Tempo Fugit Saturday 28th Sept

Saturday morning turned out fine, quite warm and sunny at the 9.30 start. Much better than the forecast of rain and high winds for Sunday. This ride had a specific purpose – a bit of tempo training. Let me explain.

Some of our Anerley ladies have booked up a cycling adventure for next April, in Mallorca. For those who know what cyclists go there for, the jewel in the crown is Sa Calobra – The Serpent.

But the above is just part of this serpentine monster climb. First you have go down to the little bay at the bottom of the hill, and then climb back up from sea level. It is then all up for 10.3 k (6 miles). Although the statistics say the average gradient is “only” 6.5%, the numbers appear to tell a different story. As you can see from the profile below, there are sections where the the gradient increases to 10 and 11%

But there is no backing out now – flights, hotel and bike hire are already booked!

So getting back to this day’s bike ride. The purpose of which, was to do a recce for some tempo paced hill training sessions during the coming winter months. Of course we do not have long hills in and around our area. But this problem is easily overcome by doing hill repeats. For example, Box Hill, Toys Hill from Brasted to the top, and Beddlestead Lane are all approx 2 mile climbs. So 3 repeats gives us the target climb of 10k/6 miles, with of course Beddlestead being the easiest to start with.

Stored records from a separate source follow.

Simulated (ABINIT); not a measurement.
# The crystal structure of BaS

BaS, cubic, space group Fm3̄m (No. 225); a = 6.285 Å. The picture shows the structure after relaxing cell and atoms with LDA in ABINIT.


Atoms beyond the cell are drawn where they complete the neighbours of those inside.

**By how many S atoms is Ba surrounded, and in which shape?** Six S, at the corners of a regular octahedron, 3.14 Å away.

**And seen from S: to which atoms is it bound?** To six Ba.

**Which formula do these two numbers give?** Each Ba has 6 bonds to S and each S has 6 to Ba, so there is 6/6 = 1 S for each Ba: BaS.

So how do we go about putting this training into practise?
You might think that the answer is to do shorter efforts at higher intensities, but all that means, is that you will be able to go out harder, before faltering on those longer climbs. The key is not training to go faster, but to train not to slow down.
This is best achieved by some extended training at tempo pace. The ultimate aim of which, is to be able to sustain a tempo paced intensity on the climbs, for an hour or more.

To do this, the training sessions will start off conservatively, with say two or three 10 minute tempo pace intervals with five minutes of gently paced recovery in between the efforts. Then over the weeks, progressively work our way up to 3 or 4 x 12 to 15 minute intervals. This will get us up to an accumulated total of an hours climbing, but using our shorter. local hills.

Climbing a hill at tempo pace teaches your muscles to recruit more fibres. This results in more power and better fuel economy. Working at a moderate intensity, makes it an easier and more fun way of doing a workout. You don’t need to hammer. Just get the pace up to where you are breathing a little harder, whilst still being able to keep talking in shorter sentences with your friends.

On our way out to our tea stop at Chiddingstone, our recce ride took us up Beddlestead, Ide Hill and several other shorter climbs. We did all of these at an approximate tempo pace. So, much more time climbing than we will be doing at the start of our progressive training sessions. These will start at the beginning of November.

At our well earned tea stop, it was for me, a most unexpected case of tempus fugit – time flies by – as I was presented with an 80th birthday card and much more from all you wonderful members of Anerley B.C. Thank you all, I really am touched by your thoughtfulness.

But soon we had to get back to tempo fugit, but with tired legs it was a bit less fugit! Especially the climb from Four Elms, up past Chartwell and finally up from Westerham to Botley Hill Farm and home. A total ride distance for me of just over 47 miles, and I don’t mind admitting that I was knackered!
Des.

Of course these training ideas are not mine, but just from a little bit of exercising my fingers on the P.C. The sources are a number of highly regarded cycling coaches. For example this well known coach, who wrote an article about getting the most out of limited time during the winter months. Just what we needed! See https://fascatcoaching.com/tips/tempo-training/

I have now, just had an update from Jo who has sent me her stats for our Saturday Ride. Snowdon is 3,560 ft so we did well!
Thanks Jo and to all the others in my supporting team.